Legal Aid Society Hosts 2017 Pro Bono Publico Awards
Seated, left to right: David Hille, Partner, White & Case LLP and Legal Aid Society Board Member; New York State Chief Judge Janet DiFiore; Louis O’Neill, Pro Bono Director & Counsel, White & Case LLP; and Patrick Rickerfor, Global Pro Bono Manager, White & Case LLP. Standing from The Legal Aid Society, left to right: Seymour W. James, Jr., Attorney-in-Chief; Richard J. Davis, Chair, Board of Directors; Blaine (Fin) V. Fogg, President; Louis S. Sartori, Director, Pro Bono Practice.

The Legal Aid Society held its 2017 Pro Bono Publico Awards program last night at The Prince George Ballroom in Manhattan honoring over 40 private law firms that assisted the Society with major law reform cases, individual client representations and other initiatives over the past year providing assistance to vulnerable New Yorkers. New York State Chief Judge Janet DiFiore presented the awards.

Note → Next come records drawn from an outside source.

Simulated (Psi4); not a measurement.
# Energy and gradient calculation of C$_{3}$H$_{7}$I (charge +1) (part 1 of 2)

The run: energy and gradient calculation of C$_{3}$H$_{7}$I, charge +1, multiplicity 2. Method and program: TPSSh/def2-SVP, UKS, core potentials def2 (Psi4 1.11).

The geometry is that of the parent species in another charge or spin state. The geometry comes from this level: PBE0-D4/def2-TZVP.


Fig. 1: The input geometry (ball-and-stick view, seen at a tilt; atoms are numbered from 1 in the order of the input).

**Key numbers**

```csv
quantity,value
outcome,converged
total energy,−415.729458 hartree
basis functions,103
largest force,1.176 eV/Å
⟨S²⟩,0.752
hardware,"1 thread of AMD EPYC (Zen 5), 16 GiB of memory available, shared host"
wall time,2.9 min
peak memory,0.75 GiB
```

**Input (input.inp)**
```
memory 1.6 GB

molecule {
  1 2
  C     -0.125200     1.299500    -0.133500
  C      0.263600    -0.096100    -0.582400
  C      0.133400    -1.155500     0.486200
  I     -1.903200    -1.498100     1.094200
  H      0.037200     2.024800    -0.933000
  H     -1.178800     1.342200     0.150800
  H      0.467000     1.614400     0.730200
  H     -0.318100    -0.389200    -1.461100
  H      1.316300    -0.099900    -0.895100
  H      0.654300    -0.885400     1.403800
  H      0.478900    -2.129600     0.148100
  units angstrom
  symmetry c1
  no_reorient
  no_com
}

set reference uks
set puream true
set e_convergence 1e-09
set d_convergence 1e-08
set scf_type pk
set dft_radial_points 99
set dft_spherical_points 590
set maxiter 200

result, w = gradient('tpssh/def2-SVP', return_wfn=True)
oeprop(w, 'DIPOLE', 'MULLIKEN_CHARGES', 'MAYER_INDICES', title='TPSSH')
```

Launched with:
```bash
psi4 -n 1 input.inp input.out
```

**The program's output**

White & Case LLP received the 2017 Honorable Jonathan Lippman New York Pro Bono Publico and Public Service Law Firm Award for their work on homeless rights, housing and defending the Sixth Amendment’s protection of the right to counsel:

Ensuring Reasonable Accommodations for Homeless People with Disabilities

In 2014, White & Case became actively involved in bringing Butler et al. vs. City of New York, a federal class action case challenging disability-based discrimination in the City’s homeless shelter system. There are over 60,000 people sleeping the City’s shelter system each night, and a high proportion of them have difficulties as a result of a disability. For some, it’s a simple thing such as needing an air conditioned room to fend off asthma attacks or mitigate respiratory illnesses; or having a place to plug in an oxygen tank. For others it involves people who can’t walk being left stranded on upper floors of buildings with no working elevators. The City's emergency shelter systems do not currently comply with numerous New York State statutes and federal civil rights laws governing accommodations of individuals with disabilities.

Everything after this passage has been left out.